Updated

Indians on Honduras' Caribbean coast are suffering invasions of their lands by squatters, loggers, palm-oil planters and drug traffickers, a U.N. official said Tuesday.

Victoria Tauli-Corpuz, the United Nations investigator on the rights of indigenous peoples, said drug traffickers cut down trees to carve airstrips from the jungle, recruited Indian youths into the trade and bought up land to launder money.

Miskito Indians and other indigenous groups are demanding Honduras' government help them protect their territory in the swampy, heavily forested region.

"There is no protection basically from invaders who come in and occupy their land, whether these are agricultural land owners or loggers, and they mentioned that even drug traffickers are entering their territories," Tauli-Corpuz said by telephone following a visit to Miskitos and other ethnic groups in western Honduras.

"Some of their lands are stripped of trees because they (traffickers) make a landing site" for drug flights, she said. "The young people don't have livelihood activities and so they are easy prey to these drug traffickers." She also expressed concern at the trafficking and prostitution of indigenous women.

Tulio Mariano Gonzales, director of the Honduran government agency that deals with the country's nine major ethnic groups said that "the government is making efforts to solve these peoples' problems, and has made significant progress."

"The situation of indigenous people in Honduras isn't the worst in the world, nor the best in the world, but they are better off than in some other countries," Gonzales said.

Authorities estimate there about 600,000 people in Honduras' minority ethnic groups, which include Indians and communities of African descent.

The Miskito complaints are similar to problems that led to confrontations in neighboring Nicaragua earlier this year.
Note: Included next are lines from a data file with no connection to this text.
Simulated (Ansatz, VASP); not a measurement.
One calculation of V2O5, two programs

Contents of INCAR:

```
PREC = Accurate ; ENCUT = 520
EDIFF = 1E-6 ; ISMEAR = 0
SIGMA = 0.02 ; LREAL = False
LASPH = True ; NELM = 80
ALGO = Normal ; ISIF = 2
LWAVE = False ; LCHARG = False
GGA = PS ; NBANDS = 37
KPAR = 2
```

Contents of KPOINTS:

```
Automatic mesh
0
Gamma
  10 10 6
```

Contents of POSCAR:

In March, Indians in Honduras seized and then released some squatters they accused of acting as pawns of big palm oil planters and loggers to illegally clear the land.

Tauli-Corpuz said the Honduran government is trying to raise money to compensate settlers for their eviction.

But in a report presented at the end of her visit, she stressed it was important for the government to investigate who was selling false land titles to the settlers as well as who was behind the deforestation. She said she had heard reports of authorities involved in illegal land sales.

Indians also oppose the creation of national protected areas that limit access to their lands and the building of hydroelectric projects in the region, she said

The impoverished coastal area was the scene of a 2012 Drug Enforcement Administration-supported raid on river boats suspected of carrying drugs. U.S. drug agents and Honduran national police tracked an airplane loaded with cocaine as it entered the country from South America. The raid ended with two pregnant women and two men dead. Tauli-Corpuz said that the "victims have not yet received adequate reparations nor justice" for the raid.

In neighboring Nicaragua, the conflict burst into violence in September, when at least nine people were killed and 20 more wounded after Miskitos took up arms to try to expel a wave of newcomers attracted in part by the area's rich tropical hardwood groves. Some settlers have also clear-cut tropical forest for cattle ranching.